At no time since December 2004 has Shell ever refuted, or challenged these allegations directly to me. A Sheriff, Judge or Magistrate I would suggest, consider it unreasonable, for Shell not to have formally challenged these allegations if they are as you now say completely unjustified and that you now, in June 2006, for the first time strongly refute these allegations.
He indeed I suggest would also consider it unreasonable, when given the chance for Directors to hear these allegations at first hand, that these opportunities were ignored by the said Directors.
Now in the further application of this Logic, even the dullest QC from the class of ’86 could, in a summing up say that, the reason Shell did not take up the offer of my client to better understand these allegations, was that in they already knew the allegations to be true. And also to support this the QC would extrapolate, why did Shell, given that these allegations are they claim quasi-defamatory, not appear on the Frontline Scotland programme, and why also, did the HSE, as a public authority, not also take up the offer. The Scottish people aren’t thick, they know why.
Even now Chairman, the Producer of the programme ‘The Human Price of Oil’ could arrange an interview with Mr. Paxman, for Mr. Brinded or Mr. Van der Veer to explain why these allegations are the strings and arrows of their outrageous shareholder and ex employee.
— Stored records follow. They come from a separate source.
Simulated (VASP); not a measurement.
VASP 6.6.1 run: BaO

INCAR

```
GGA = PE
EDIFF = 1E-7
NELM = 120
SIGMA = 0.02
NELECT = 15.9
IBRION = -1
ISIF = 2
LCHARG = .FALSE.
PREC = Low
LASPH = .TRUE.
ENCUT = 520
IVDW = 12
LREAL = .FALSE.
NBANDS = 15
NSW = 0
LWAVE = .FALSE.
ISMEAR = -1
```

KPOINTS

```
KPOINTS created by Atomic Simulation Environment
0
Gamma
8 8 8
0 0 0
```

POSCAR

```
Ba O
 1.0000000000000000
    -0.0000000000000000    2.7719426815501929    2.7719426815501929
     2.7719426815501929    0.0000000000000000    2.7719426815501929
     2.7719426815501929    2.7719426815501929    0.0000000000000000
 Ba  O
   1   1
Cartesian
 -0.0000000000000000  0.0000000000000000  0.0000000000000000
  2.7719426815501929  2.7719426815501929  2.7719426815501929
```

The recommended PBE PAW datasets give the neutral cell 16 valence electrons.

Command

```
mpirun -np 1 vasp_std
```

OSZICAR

As discussed and shown to me by JS and RB in July the investigation findings listed were that
· The investigation found no evidence that the short term measures in 1999 recommended to immediately reduce risk on Brent Bravo were ever carried out and the long term actions to reverse the negative safety culture were truncated when only 20% complete
· I understood that in general the members of the PSMR team interviewed were supportive of me and corroborated in great measure what I alleged, and, like me had this abiding sense of failure, abject failure, that our attempt in 1999 to get Directors of Shell to accept the validity of their own internal audit findings – we fought against a hostile environment of extreme denial, it was a surreal experience
· That the Oil Director Chris Finlayson (CF) has never answered the charge of why he did not revoke his misleading remarks to media re Touch F All and it appears he only reluctantly accepted the findings in 1999 ‘to prevent a bun fight between Auditors and the Brent team’ - nevertheless he accepted the findings and in the acceptance was obliged to follow then through
· That the decision of MB to keep the Brent Asset Manager in position was described by RS as ‘inexplicable’, no explanation was given why he did not consider the position of the General Manager, and Deputy Asset Manager
· That Peter Wyatt (PW), at that time HSE Manager in Shell Expro could not remember in 2005 the contents and discussion of a prolonged meeting at which he arbitrated between the audit team and the Brent General Manager in 1999 at which amongst other things it was admitted that ESDV leak-off tests had been purposely falsified. RS stated he was ‘disappointed’ by PW
· That MB’s decision to dismiss the SIEP Lead Auditor was because the Brent Management team would not be perceptive to his continued involvement in remedial actions – not surprising when the Audit Leader had requested their suspension from duty
· That the General Manager of Brent refused to attend the 22nd October meeting although he knew most of the flak was coming his way. Despite my plea to the Oil Director to postpone the meeting, in line with Shell Group audit principles (that is not to discuss the findings of an audit without the auditee being present), the meeting went ahead
· That almost no files were now available in UEFA (Internal Audit) department in Aberdeen related to PSMR, they had gone missing
· That the PSMR files held by EPS-HE library in the Hague had to be replaced in 2003 by me, they had also gone missing
· That contrary to recent Shell press statements, no audit was carried out on Brent Bravo in 2000, but on Brent Charlie
This I think puts an entirely different reflection on things and suggests that Shell press releases, indicating that their internal investigation exonerated them, and that Campbell’s accusations were perception, rather than fact, have been misleading to the point of deception.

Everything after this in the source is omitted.